Wednesday 15 September 2010

Question

And does it fall to you to rescue me? Will you put your hands around my little waist, encased in metal bones? Will you kiss my lips and breathe in every secret that I long to speak, but can't? Oh, I could tell you all the thoughts that visit me at night, but do you think that I would rest under your boot so easily?

Tuesday 14 September 2010

Dacryphilia

It is a very difficult thing indeed to want to cry, to be made to cry, but to resent each single tear that is shed. To feel the most protected corners of your mind, the ones which you guard so jealously, laid bare. Like a bird with broken wing, helpless in the palm of your lover, it is these moments where the tears come most freely, tracing their inky black lines of mascara.

Does your lover ever ask you why you cry? Does he whisper softly in your ear, force your lips to shape the words? Does he realise that every time he makes you weep, you lose a part of yourself to him? Perhaps he is a collector, perhaps one day he will make you whole.

It is a very difficult thing indeed to want to cry, to be made to cry.

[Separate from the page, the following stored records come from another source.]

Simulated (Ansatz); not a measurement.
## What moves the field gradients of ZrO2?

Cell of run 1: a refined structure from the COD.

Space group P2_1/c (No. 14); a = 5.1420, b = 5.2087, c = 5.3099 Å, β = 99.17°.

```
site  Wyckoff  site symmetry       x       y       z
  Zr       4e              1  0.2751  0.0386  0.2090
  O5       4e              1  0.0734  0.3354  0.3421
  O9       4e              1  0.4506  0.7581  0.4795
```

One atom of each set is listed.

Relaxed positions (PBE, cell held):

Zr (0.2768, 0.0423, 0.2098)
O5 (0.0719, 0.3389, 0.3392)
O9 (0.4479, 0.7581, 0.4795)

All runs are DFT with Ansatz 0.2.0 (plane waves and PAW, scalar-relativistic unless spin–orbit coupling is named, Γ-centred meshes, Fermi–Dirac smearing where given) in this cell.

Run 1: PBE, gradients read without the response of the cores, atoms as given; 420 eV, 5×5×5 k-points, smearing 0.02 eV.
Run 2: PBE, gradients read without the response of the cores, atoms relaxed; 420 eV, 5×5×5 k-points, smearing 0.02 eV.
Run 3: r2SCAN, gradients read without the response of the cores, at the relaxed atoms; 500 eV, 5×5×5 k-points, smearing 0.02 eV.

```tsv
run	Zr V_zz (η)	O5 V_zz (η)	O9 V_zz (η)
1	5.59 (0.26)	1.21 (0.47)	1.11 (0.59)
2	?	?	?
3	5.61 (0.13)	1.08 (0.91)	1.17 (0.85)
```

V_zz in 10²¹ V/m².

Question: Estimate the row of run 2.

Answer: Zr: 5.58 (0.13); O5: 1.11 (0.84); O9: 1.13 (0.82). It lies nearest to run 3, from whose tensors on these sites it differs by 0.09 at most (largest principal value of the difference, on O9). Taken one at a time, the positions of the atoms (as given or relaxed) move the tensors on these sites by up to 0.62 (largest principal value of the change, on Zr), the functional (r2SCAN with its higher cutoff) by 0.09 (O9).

*Should probably qualify this as being unrelated to Alistair. It's a kinky thang.

Monday 13 September 2010

My Friend, The Knight.

I can count my real friends on one hand, and perhaps not even make it to five. Oh, I have plenty of acquaintances, but real you-can-call-me-at-4am-because-you're-distraught friends, it's a one-hand job.

And this post is dedicated to The Knight. Apart from some of his values regarding masculinity and femininity, (if you're reading this, Knight, you know what I mean), apart from those, he is what every man should aspire to be, and frankly women too. He is honourable, loyal, loving. He is there for me no matter what, even when he is going through a bad patch himself. He puts up with the way I sometimes retreat because of my depression, and tells it like it is when I need to hear that too.

You are an awesome man, "The Knight". I am loving you and your wife too.

Thank you for everything you do for me.

The Alistair Update

We spoke.

He had a tantrum from down the other end of the phone. I smile now, because sometimes I even find his tantrums endearing. This wasn't one of those times.

My boyfriend is a foot-stomper, literally. (I secretly find it sweet when he does that, which might be one of the keys to our longevity).

He almost always knows what is occuring inside my head. I am as transparent as a pane of glass to him. But I am a creature of extremes, and so it is either that way, or we are speaking foreign languages to each other.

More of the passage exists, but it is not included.